By Jack Ballingham
This year, elections to the national committees of both Young Labour and Labour Students will take place, on an earlier than usual timetable after the Party’s NEC decided to bring the process forward. These elections are young members’ opportunity to choose their national voice within the Labour Party for the next two years.
Young people now have to face a society in which they will be the first generation in living memory to be worse off than their parents. Higher education remains inaccessible and expensive, and the government has neglected to invest properly in further education. Private renting, at sky-high prices and in terrible condition, is the reality for many young people, in an era where council housing seems more a vague memory of the past than a possibility in the present.
These, and the myriad other crises facing young people today, demand swift and radical action from an incoming Labour government. Available data suggests that the Party now commands the support of an overwhelming majority of young people (indeed, of anyone younger than their 60s). Progressive action on housing, education, wages, the climate crisis and more is an absolute necessity. To squander this support by failing to address the issues affecting these voters would be a mistake of historic proportions.
However, the Party leadership has, in recent years, made it quite clear that solving these issues is not on the agenda. Keir Starmer has backtracked on his leadership pledge to abolish tuition fees when in office, to take one example. In housing, transport, education and industry, progressive policy is in the firing line or has already been junked. The slow death of the £28 billion green investment pledge is the latest instalment in this saga.
On the other side of the coin, young members within the Labour Party must also be recognised and engaged with as young members. This demands equal dignity and a seat at the table, and for young members not to be treated by the leadership and NEC as an inconvenience.

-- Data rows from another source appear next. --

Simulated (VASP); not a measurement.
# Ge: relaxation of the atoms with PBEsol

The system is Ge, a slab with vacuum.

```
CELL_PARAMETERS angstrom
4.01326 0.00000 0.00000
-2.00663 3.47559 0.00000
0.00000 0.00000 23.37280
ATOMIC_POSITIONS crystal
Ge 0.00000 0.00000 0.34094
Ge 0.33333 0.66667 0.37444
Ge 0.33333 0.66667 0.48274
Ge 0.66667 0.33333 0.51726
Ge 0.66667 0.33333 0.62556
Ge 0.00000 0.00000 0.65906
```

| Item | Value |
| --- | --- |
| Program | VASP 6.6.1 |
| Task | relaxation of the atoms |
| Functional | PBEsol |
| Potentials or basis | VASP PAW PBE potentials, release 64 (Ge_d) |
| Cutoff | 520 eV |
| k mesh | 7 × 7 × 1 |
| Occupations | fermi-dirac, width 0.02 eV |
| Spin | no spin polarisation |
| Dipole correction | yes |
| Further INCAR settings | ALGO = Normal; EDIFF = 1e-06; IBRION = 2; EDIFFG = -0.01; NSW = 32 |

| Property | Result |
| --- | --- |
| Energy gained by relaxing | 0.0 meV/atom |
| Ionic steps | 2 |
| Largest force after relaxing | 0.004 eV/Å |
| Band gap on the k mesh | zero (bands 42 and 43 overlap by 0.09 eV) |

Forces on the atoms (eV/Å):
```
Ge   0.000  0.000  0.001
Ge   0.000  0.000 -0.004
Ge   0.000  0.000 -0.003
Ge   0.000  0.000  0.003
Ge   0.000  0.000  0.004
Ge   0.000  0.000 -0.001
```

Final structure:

Young Labour and Labour Students should serve as a voice for young members within our Party, not just as a reserve army for official Party campaign days. There is more to being a young member of the Labour Party than to be deployed to marginal seats; like any other Party member, young Labour members want to campaign, but also to develop policy, take on leadership and advocate for what is right. Their organised bodies should be forums for policy discussion, and sites of democratic decision-making, as well as campaigning.
And yet, this is not the reality we currently face. At Party Conference in 2023, an NEC rule change removed CLP youth officers from their executive committees. Labour Students appears to have rapidly reverted to the old anti-democratic habits of ‘NOLS’, which it was supposed to have escaped. Its first conference was shorn of its constitutional status, while Young Labour has been barred from holding a conference, organising events, posting on social media or even communicating with its members for some time.
It is clear that Socialist Future candidates, for both Young Labour and Labour Students, are the only ones offering a genuine commitment to tackling these issues. It is crucial that both of these committees will speak up for their members, advocate for the necessary policies to benefit our generation, and play their part in electing the next Labour government – and after that, will hold them to their promises.
All of the above considered, as a candidate for the position of International Officer on the Young Labour committee, I am also keenly aware of the rapidly mounting crises abroad, and the pressing need for an internationalist outlook. The problems affecting young people here in Britain are important and urgent, but seem to pale in comparison with the everyday realities of young people elsewhere.
The climate crisis, for instance, will affect today’s young people most severely, whether in Britain or anywhere else; it is possibly the deadliest manifestation of the classic ‘tragedy of the commons’ problem. It is unsurprising that it ranks highly among young British voters’ priorities.
It is also the reality, however, that young people in other parts of the world are battling with the impacts of the crisis right now, nowhere more so than in the Pacific island nations. People there face the prospect of their homes being submerged by rising sea levels in the comparatively near future. Tuvalu’s own negotiator at the COP28 conference, herself only 25 years old, was reckoning with a future where her home no longer exists. The representative of the Marshall Islands movingly stated that “we will not go silently to our watery graves”.
As well as the climate crisis, young people around the world are also badly affected by war and conflict. In our current era, it seems that children and young people are no more shielded from the horrors of war than anybody else. Amid all the coverage of the conflict in Palestine, it must be remembered that half of those under siege in Gaza are children. The UK has a moral obligation to do what it can to stop this suffering, in Gaza and elsewhere, which it is currently not meeting.
Young Labour, Labour Students, and the whole Labour Party and movement, have a duty to stand in solidarity with young people living the day-to-day reality of these ongoing crises abroad, and to hold our leaders to account when they fail to do so themselves. In these current elections, I and all Socialist Future candidates are committed to putting this internationalism at the heart of Young Labour’s activity.
Nominations for the Young Labour and Labour Students committees may be made up until 23rd February. Young Labour nominations must be made by Young Labour branches or, in their absence, by CLPs. Labour Students nominations may be made by any individual verified student member of the Party. The voting period for both elections is 14th March – 5th April.
Jack Ballingham is a Young Labour member in Selby CLP, and a Socialist Future candidate for the position of International Officer on the Young Labour committee.